Using OpenTelemetry OpAMP to modify service telemetry on the go

By Nimrod Shlagman (Cisco) | Wednesday, October 19, 2022

Blog posts are not updated after publication. This post is more than a year old, so its content may be outdated, and some links may be invalid. Cross-verify any information before relying on it.

How verbose should your service telemetry be? Should a service output all traces, metrics, and logs 100% of the time? How much of the service traffic should be sampled? I would like to suggest the answer of “it depends”. Desired telemetry data differs in a service lifecycle from development to continuous deployment. It changes when clients face an error or a service has been thrown into a major scale.

It is possible to change a service telemetry configuration or sampling rate. Usually, it requires only a minimal code change and a deployment process. It might not seem a lot, but whenever facing a change like this across an entire system, we tend to avoid it. Instead, it is common to collect as much data as possible, which causes an issue by itself. Can we dynamically modify service telemetry without those barriers? Thanks to OpAMP protocol and the people behind it, I believe that the answer is about to change.

OpAMP stands for Open Agent Management Protocol. It aims at managing large fleets of data collection agents, and its GoLang implementation is at the Beta stage. It allows configuration changes as well as package downloads. It defines the communication between the OpAMP server and OpAMP client but does not assume any particular client-agent relationship giving it a lot of flexibility.
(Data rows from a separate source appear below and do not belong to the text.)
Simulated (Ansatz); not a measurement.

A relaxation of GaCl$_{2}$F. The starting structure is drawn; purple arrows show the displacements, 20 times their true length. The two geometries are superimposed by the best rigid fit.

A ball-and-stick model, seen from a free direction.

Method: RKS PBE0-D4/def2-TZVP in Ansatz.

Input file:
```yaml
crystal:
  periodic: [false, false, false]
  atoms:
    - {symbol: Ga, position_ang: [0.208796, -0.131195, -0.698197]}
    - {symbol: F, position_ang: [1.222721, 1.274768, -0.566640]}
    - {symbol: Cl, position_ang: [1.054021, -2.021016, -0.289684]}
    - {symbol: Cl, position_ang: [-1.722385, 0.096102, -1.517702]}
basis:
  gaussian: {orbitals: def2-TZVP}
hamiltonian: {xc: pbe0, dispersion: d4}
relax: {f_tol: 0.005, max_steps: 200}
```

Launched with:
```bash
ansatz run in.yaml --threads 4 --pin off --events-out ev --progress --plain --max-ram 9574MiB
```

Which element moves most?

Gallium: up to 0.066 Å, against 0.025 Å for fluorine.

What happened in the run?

In the following example, we’ll create a simple GoLang server, instrument it, and then control it with an OpAMP server and supervisor. We won’t dive into OpAMP implementation itself, but rather focus on its implications using these examples.

First, consider this basic go server:

package main

import (
	"fmt"
	"log"
	"net/http"
)

func httpHandler(w http.ResponseWriter, r *http.Request) {
	fmt.Fprintf(w, "Hi! This action could create a trace!")
}

func main() {
	handler := http.HandlerFunc(httpHandler)
	http.Handle("/", handler)
	fmt.Println("Starting server on port 8080")
	log.Fatal(http.ListenAndServe(":8080", nil))
}

Next, add a basic configuration file named effective.yaml. Place it in the same folder as our main.go file with this configuration:

instrument: false

Let’s add a basic configuration handler to our server:

package main

import (
   "fmt"
   "gopkg.in/yaml.v3"
   "io/ioutil"
   "log"
   "net/http"
   "path/filepath"
)

type configurations struct {
   Instrument bool
}

func httpHandler(w http.ResponseWriter, r *http.Request) {
   fmt.Fprintf(w, "Hi! This action could create a trace!")
}

func main() {
   filename, _ := filepath.Abs("./effective.yaml")
   yamlFile, _ := ioutil.ReadFile(filename)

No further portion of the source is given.